His figures were only slightly off. If he had a $200,000 down payment and he could lock in a $1,998 monthly payment on a $620,000 borrowed amount, he could afford a property priced at $820,000. However, since I was suspicious of the kind of mortgage he was talking about, I told him to bring his letter to me and we could figure out exactly what he could qualify for. Instead, he invited me to his house. I thought it was a good idea because he has a billiard table and it might be some consolation to him, that as I was putting his dream of living in a mansion on hold, he would be annihilating me at 8-ball.
I came to his house prepared. I found out that a $310,000 mortgage for 30 years with a $999 monthly payment is a 1% interest mortgage. Then, when I read the proposal he had received, it was as I had expected. What this letter was offering was a negative amortization mortgage.
I had to read some very small print but after I did, here's what I found out. Once you close on the $310,000 mortgage, you have up to three years in which they will accept a minimum monthly payment of only $999. During these three years, regardless of what you're paying, the mortgage is a 7% mortgage.
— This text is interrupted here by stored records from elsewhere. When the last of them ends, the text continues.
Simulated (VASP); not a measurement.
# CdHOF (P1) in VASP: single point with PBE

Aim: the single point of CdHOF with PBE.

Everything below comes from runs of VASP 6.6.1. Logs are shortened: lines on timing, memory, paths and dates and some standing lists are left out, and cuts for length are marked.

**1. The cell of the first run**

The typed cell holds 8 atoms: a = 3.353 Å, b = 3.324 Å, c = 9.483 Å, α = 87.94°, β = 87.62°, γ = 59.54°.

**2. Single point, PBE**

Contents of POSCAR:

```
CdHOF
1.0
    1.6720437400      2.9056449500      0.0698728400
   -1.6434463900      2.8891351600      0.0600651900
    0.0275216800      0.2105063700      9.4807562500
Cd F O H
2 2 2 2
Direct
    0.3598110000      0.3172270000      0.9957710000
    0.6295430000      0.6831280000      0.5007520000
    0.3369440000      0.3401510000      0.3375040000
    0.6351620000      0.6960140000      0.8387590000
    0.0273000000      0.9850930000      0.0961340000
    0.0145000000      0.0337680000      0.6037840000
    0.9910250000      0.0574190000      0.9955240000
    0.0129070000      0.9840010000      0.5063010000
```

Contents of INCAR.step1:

In order to amortize normally, or be paid off normally, a $310,000 mortgage at 7% for 30 years requires a monthly payment of $2,062.44. This $2,062.44 includes interest and principal. In the early stages of a negative amortization mortgage, no principal is paid. The entire payment goes toward paying the interest on the loan. The interest due on the first payment of this loan is $1,808.33. Since the payment will be $999, $809.33 ($1,808.33-$999) will be added to the principal. Since this mortgage will have a principal that is increasing instead of decreasing, it is what is known as a negative amortization mortgage.
With the terms of this mortgage, it would accumulate $32,316.76 more debt over 3 years, which when added to the $310,000 original mortgage, totals $342,316.76 principal owed. When the negative amortization period of the mortgage ends, the mortgage becomes a regular mortgage. In this case, that happens after 3 years. Then, there is 27 years left to pay the $342,316.76 owed at 7 %. This would take a monthly payment of $2,354.51. A far cry from $999 a month!
Remember, all these numbers were for a $310,000 mortgage; my friend was looking to apply for twice that much because he feels he could make a $1,998 monthly payment. Instead, after 3 years his payment would be $4,709.02!
There are many different variations of negative amortization mortgages, but this example gives you an idea of how they work. Lately, it seems that the most fashionable type of negative amortization mortgage uses a 40-year term. Sometimes the small payments are allowed for up to 5 years and the principal is allowed to increase up to 25% more than its original value.
The idea behind negative amortization mortgages is just to get more people to qualify for a large mortgage, even though when the negative amortization period of the mortgage ends, they may not be able to make the much higher payments.
Of course, in a perfect market, the property's value will increase more than the amount the negative amortization mortgage will add to the principal owed. So, in this perfect market, one would gain equity in the property. Then, he could sell the property at a profit. If a negative amortization mortgage had not been available, he would not have been able to qualify for a large enough loan to purchase the property, and so, would not have been able to make a profit from it. This, however, is what I call dynamite speculation. Dynamite speculation is speculation that may blow-up in your face.
I would never recommend taking the risk a negative amortization mortgage presents to a borrower. He may not be able to make the large monthly obligation he will eventually have, and if the price of his property doesn't skyrocket, he wouldn't be able to sell his property at a profit. So he would be risking foreclosure.
As I was being creamed for the seventh game of 8-ball in a row, my friend came to the realization that a negative amortization mortgage was not right for him, and maybe, not right for anybody. He further realized that a few hours ago, he was all ready to buy a new house when he previously had not been giving any consideration to doing so. Therein lies the power of an advertisement for a negative amortization mortgage.
In the classic movie, "Smokey and The Bandit," Sheriff Buford T. Justice strolls up to a young man who was about to strip parts from an abandoned vehicle. He told the young hoodlum to turn around and put his hands on the car. Then the lawman gave the young man a good boot in the pants and warned him, "That was an attention getter!" When you see an advertisement for a mortgage which offers a large loan with a very small monthly payment required, that too is an attention getter. So beware, that mortgage, after it gets your attention, might just turn around, and like Sheriff Justice, give you a real good kick in the pants.